Sunday, May 29, 2005

Fat Bottom Girls

The other day I was at the grocery store and as I was walking down the baking aisle I noticed that there was almost no cake mix on the shelf. I thought, "Who the fuck is eating all this goddamn cake?" And then I looked around at the other customers. A few elderly people, some MILF's here and there, and then there was this HUGE fucking gastropod of a woman riding around in one of those motorized carts that stores provide, and walking next to her was, I assume, her husband, who was also definitely NOT a fashion model. How the fuck do people do that to themselves?

Back when I was in college I worked as a checker at Safeway and I remember the SHIT that people bought for themselves and their families. It was simultaneously hilarious and tragic when a 400 pound woman would come through my line with a cart full of diet sodas, junk food, and then, like 10 cases of Slim Fast, like that shit offsets each other. I look at these people and I just KNOW that they think a package of Oreo's is one serving. And this was NOT a rare occurance at ALL. This was literally every other customer. No bullshit.
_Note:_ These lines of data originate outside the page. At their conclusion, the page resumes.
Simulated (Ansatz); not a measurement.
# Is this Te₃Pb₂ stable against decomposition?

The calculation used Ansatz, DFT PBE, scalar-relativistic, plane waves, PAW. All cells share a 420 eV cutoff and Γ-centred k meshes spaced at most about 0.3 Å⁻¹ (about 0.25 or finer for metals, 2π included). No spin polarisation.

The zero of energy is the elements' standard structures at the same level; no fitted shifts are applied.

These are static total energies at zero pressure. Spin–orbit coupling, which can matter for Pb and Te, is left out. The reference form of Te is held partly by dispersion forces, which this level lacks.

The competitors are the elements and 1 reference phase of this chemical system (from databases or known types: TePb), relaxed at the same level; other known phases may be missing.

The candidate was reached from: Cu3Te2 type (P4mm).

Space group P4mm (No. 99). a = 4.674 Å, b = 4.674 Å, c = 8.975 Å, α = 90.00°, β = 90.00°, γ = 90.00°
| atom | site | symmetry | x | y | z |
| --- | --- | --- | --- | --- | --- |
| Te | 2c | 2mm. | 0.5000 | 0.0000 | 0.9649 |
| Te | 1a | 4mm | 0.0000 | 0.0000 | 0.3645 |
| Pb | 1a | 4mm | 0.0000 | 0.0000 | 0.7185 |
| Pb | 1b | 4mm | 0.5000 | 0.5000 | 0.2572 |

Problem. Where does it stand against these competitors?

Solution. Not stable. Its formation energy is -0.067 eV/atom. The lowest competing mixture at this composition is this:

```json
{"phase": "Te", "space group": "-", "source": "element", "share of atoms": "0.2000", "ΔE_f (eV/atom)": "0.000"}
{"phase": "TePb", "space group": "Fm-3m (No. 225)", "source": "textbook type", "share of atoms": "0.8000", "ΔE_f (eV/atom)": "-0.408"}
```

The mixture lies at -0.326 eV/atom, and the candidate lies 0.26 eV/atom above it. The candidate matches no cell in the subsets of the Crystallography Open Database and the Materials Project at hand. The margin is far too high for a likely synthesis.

Next time you visit a grocery store, as you walk around, take note of all the things you see where the primary selling point is either chocolate, cheese, bacon, or frosting. I shit you not, one or more of these four things is in just about EVERYTHING. I guarantee you will find this to be absolutely true. EVERYTHING comes in some variety with one of these things, and then people wonder why their asses weigh 300 pounds. C'mon! You may also notice that pretty much everything is available in three different categories : regular, "light," and fat free. Is it REALLY that hard to NOT eat fuckin' ice cream? Can these people REALLY not start their day with a box of Pop-Tarts? Why don't people have self-fuckin'-control? Are their lives really so empty that they have to drown their sorrows in chocolate syrup? And getting back to Pop-Tarts, I really hope that parents aren't feeding that shit to their kids and thinking it's healthy. Look at the flavors they come in! Hot Fudge Sundae? S'mores? That is NOT a healthy fuckin' breakfast! You might as well just pour 'em a bowl of sugar with some Flintstones vitamins crushed in it and be done with it. At least you'll know what the fuck they're getting.

I'm sorry, but these people are fuckin' pathetic. Get your ass out from behind the desk, put down the fuckin' Dunkin' Donuts box and walk your fat ass around the block, for Christ's sake! Now they got this fuckin' Atkins bullshit, which is not an entirely terrible thing, even though I think it's bullshit, but then Atkins offers all of these chocolate bars and cinnamon sugar cereals and strawberry shakes and shit, because, I can only guess, fat people just CANNOT live without sugar! What the fuck is wrong these people?!

It only goes to prove that fat people are the world's biggest suckers. All the fad diets, all the excercise machines, all the diet pills, all of that crap is BULLSHIT. I've got the ONLY foolproof, ABSOLUTELY scientifically proven way to lose weight permanently, and here it is, completely free of charge : EAT LESS AND EXCERCISE. That's all. That's it. That's the only thing that works for ANYBODY. Except that people, ALL people, are fucking lazy. If they think they can lose weight WITHOUT actually having to move their big fat ass, they'll be more than willing to go broke doing it. And THAT is what all of the proponents of these diets are counting on, NOT because they want you to lose weight, but because they want you to be reliant on their products for the rest of your life. Curing fat people is what they say they're trying to do, but really they're like drug dealers. Try it once, lose a few bullshit pounds here and there, and as long as people see SOME results, even if it's a meaningless 3 pounds, they'll keep coming back for more, even though in the long run, they'll only get fatter and fatter.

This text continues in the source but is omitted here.